The Only Thing Worse Than a Bad Game is a Neglected One
There are few worse fates for a game franchise than neglect. Even a poor conclusion seems like a kinder prospect: you at least have that sense of closure. A neglected series never truly goes away, always trapped between the possibilities of continuation or cancellation. There are countless reasons for why it might happen – financial difficulties, publishing struggles and so on – but it’s always difficult to see.
For the longest time, the Shenmue series was the poster child for neglected franchises. Although the first two games were fondly remembered by many, it would be well over a decade before production of the third game got underway. I still remember seeing the jubilation at its announcement, at the same show as its fellow missing-in-action title The Last Guardian. After so long, though, will it ever truly live up to the wistful hype surrounding it after so many years? Ideally, it would have been released soon after its predecessors.
Having never played Shenmue myself, its long stay in limbo was always a distant issue for me. More close to home was the abrupt disappearance of Capcom’s Breath of Fire series, a collection of loosely connected RPGs that began in the ’90s. Breath of Fire 4 has always been one of my favourite games, and I was unsurprisingly, a little upset when the series was quietly shelved after a fifth game on the PS2. All we’ve had since then is a mobile game that never made it out of Japan, and one member of staff at Capcom once referred to the series as a “resting IP”. Personally, I think this nap has lasted a little too long.

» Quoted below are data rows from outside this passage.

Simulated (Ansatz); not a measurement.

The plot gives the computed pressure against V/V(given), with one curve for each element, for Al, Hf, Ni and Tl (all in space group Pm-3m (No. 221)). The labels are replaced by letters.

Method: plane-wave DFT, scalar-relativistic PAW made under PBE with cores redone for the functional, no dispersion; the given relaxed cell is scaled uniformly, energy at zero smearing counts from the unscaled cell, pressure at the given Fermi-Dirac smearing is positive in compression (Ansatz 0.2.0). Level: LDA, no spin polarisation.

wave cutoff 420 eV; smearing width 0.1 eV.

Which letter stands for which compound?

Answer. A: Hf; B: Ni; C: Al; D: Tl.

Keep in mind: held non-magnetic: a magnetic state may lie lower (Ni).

Neglect is a funny thing. It doesn’t always mean you’ve just left something on the shelf to collect dust. Take Silent Hill, for example. I was always more of a Resident Evil fan, but there’s no denying that Silent Hill got tense horror just right. It’s rare for every game in a series to receive stellar reviews, but Silent Hill managed it – for a while. After a few excellent games – three or four, depending on who you ask – then came the ports, the spin-offs and the prequels, few of which were well-received. The most recent attempt at revitalising the series, Silent Hills, managed to get a demo out before being abruptly cancelled.
Publishers loaning out their IPs to third-party developers is nothing new. As with successive Silent Hill games, Capcom also tried it with Resident Evil: Operation Raccoon City and DmC: Devil May Cry, to mixed reception. I don’t think there’s anything wrong with having a new team put their spin on things. Innovation benefits us all. I do, however, believe that a respectful adherence to the source material (with help from its creators, ideally) is crucial to the success of outsource projects.
Neglect can also come from excess. As much as I have fun with them, I have to point the finger at Koei’s Dynasty Warriors series. There are eight main-series games so far, and many of those each have two spin-offs in the form of Xtreme Legends and Empires editions. I love them all, and I’ve been playing them for half of my life, but I feel like it would be better for everyone if the developers prioritised quality over quantity. Thankfully, the upcoming Dynasty Warriors 9 looks like the labour of love I’ve been waiting for. Fingers crossed!
A neglected game or series isn’t always terrible. I would much rather be playing a great game with an uncertain future than a terrible one. Despite how it meandered towards mediocrity, Silent Hill’s earliest instalments are still superb experiences even now. Breath of Fire’s future may look bleak, but that won’t stop me from going back to Breath of Fire 3 and 4 every couple of years.
I just wish more care would be taken during development. I don’t doubt that spending years developing a game is hard work, but it’s never easy seeing the games we love not getting the send-off they deserve.